The recipients are over 30 startups and the three major investors, accounting for more than a third of all investment were: Circle – the social payment provider whose Bitcoin P2P payment app recently got integrated in Apple’s iOS 10, the sidechain developer Blockstream and the distributed ledger solutions (DLT) provider Digital Asset holdings.

The report entitled “The Future of Blockchain: Bitcoin, Remittance, ID Verification & Smart Contracts 2016-2021”, highlights the increasing diversification of the applications of the blockchain technology ranging from identity to asset management. The report notes that the banking sector is particularly proactive in the adoption and deployment of the DLT technology.

Not long ago several major Japanese banks announced their intention to build a blockchain-based fund transferring system with the DLT-based real-time gross settlement system (RTGS), currency exchange and remittance network Ripple.

Also recently, a leading markets operator, ICAP, said it has joined forces with the financial services company BNY Mellon, Deutsche Bank, Banco Santander, the UBS financial services company and the enterprise technology Clearmatics to further the development of the blockchain-based Utility Settlement Coin (USC) concept.

At the same time, European Securities and Markets Authority (ESMA) and the Bank of Russia said they were also looking into various applications of blockchain in the financial sector.
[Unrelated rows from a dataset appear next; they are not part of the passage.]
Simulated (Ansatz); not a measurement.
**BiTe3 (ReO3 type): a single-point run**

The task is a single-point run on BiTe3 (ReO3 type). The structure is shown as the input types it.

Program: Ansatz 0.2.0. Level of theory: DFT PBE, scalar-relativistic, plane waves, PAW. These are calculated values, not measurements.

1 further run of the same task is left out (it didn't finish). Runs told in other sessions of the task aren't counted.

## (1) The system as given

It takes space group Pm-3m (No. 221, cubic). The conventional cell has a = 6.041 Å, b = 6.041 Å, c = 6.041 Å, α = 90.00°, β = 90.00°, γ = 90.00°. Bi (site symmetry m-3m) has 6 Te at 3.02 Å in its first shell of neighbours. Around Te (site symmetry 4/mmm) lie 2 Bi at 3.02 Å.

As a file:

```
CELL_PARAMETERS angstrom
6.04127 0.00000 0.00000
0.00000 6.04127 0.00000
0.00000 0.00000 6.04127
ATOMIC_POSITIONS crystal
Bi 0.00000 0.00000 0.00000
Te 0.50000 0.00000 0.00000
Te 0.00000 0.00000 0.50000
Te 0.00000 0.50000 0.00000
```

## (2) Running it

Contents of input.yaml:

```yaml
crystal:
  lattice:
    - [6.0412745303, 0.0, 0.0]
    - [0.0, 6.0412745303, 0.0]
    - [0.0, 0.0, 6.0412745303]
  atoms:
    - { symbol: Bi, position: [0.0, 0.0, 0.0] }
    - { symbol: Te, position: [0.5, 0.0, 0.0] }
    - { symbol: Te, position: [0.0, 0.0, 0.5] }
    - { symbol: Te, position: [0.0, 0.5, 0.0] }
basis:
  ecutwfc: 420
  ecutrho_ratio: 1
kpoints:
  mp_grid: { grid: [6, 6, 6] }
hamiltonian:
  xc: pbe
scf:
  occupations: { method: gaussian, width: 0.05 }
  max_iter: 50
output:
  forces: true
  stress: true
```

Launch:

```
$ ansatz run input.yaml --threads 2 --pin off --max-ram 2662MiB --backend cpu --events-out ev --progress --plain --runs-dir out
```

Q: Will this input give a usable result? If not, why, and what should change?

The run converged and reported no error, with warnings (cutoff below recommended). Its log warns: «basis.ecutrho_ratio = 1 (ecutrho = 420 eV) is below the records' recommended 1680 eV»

The findings of Juniper Research claim that the introduction of blockchain-based systems would substantially reduce the risk of error and the time necessary for error checking, as well as lower the costs of cross-border remittance fees for consumers.

The study, however, cautioned that the blockchain technology is not infallible and bears the potential risk of bugs or flaws that are visible to all users of that particular blockchain and can be exploited. Like for example the June hack of the Ethereum’s Distributed Autonomous Organization (DAO) when a someone broke into the blockchain and, exploiting a loophole in the system, stole Ethers worth around $80 million by then exchange rates.

“While blockchain technology offers the potential for increased speed, transparency and security across an array of verticals, there has to be rigorous and robust roadtesting in each unique use case before any decision is taken,” noted the author of the research Dr Windsor Holden.